Q5: why are there so few retreats on samatha and the jhānas
Yogi: Why do there appear to be so few retreats on samatha and the jhānas?
Rob: Yeah. Is the tape on? It is. [laughter] No, I'm kidding. [laughter] Partly it's because it's a very difficult practice. So this whole retreat was an experiment. I viewed it as an experiment. [laughter] Don't ask me whether it was a success or a failure. [laughter] My sense was a lot of this stuff is more accessible than is generally known. And I just wanted to present the beginnings, and people have a sense that they can begin on something.
To really get into it, I mean, my sense was, if I was going to do a real samatha retreat, I would make it a month-long period, so that people can really get a sense of, "I can know what the first jhāna really is," and have some sense of mastery with it, and just really get into it. So partly it's that -- it's the length of retreat and what's required. And partly -- it's all kinds of things, you know. People are going to move at very different rates. And there's going to be this question, which I talked about, of people measuring and feeling the pain of that -- which is difficult; it's difficult stuff.
Then there's a whole kind of historical thing about how the Dharma has been transmitted to the West. And it's just that the particular traditions, in the thirty or thirty-five years of the Dharma in the West, that are prominent in the West, the particular traditions -- I'm not going to name anything -- those particular ones are almost anti-samatha practice, anti-jhāna. And those traditions have had a huge effect on the whole way that Dharma has spread in the West.

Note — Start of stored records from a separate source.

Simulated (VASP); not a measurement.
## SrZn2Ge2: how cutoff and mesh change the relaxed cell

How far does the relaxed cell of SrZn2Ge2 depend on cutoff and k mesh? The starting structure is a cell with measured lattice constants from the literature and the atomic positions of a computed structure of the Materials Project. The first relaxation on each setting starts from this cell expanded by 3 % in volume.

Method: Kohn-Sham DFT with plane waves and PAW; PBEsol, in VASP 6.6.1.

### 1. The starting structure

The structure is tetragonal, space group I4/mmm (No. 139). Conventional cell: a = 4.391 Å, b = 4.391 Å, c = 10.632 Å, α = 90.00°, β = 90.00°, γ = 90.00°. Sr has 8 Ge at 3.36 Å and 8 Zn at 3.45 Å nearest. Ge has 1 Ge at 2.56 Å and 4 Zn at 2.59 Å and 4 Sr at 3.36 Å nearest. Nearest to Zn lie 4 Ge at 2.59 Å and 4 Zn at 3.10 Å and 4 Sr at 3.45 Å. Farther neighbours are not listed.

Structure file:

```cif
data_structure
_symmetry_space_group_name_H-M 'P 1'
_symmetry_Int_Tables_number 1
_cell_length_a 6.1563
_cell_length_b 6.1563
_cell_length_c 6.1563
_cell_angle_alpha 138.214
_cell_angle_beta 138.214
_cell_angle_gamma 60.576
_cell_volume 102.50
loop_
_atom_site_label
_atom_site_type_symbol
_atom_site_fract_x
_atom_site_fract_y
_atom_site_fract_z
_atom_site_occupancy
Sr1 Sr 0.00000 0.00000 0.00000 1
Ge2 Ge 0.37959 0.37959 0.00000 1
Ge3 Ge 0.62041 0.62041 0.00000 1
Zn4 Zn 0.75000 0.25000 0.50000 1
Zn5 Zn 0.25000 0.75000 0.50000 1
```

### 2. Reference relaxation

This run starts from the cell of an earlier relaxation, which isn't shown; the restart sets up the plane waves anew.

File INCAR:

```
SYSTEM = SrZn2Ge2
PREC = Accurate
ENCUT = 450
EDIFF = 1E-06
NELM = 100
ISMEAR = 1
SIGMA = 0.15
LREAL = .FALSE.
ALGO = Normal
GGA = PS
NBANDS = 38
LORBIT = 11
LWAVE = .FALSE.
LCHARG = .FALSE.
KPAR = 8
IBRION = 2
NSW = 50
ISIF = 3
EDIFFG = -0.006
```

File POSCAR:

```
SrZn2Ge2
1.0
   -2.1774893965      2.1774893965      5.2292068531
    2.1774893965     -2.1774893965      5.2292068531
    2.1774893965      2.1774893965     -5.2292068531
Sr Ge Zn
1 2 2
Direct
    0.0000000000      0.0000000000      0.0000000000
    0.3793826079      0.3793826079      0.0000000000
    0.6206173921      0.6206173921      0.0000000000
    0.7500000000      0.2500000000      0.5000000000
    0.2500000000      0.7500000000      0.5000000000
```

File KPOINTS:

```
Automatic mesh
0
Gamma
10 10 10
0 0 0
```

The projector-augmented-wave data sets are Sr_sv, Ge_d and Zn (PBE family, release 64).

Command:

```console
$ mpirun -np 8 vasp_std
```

My guess and my hope is that as the Dharma grows in the West, there will be this broadening that I was talking about right at the beginning, and the very real sense that it's fine to do this. It's fine to do this aspect -- the three aspects, and there are many more avenues. It's fine to do that for a few years, and people will respect, "Oh, you're doing that right now. That's great. I'm doing this," or "We're doing this one together," or whatever. There will be a sense of the breadth, and the samatha and jhāna practice will come into the whole of Western Dharma in a very real way. I don't feel it's there as a sort of collective maturity yet.
Is that okay? Was that what you were getting at? I'm not sure.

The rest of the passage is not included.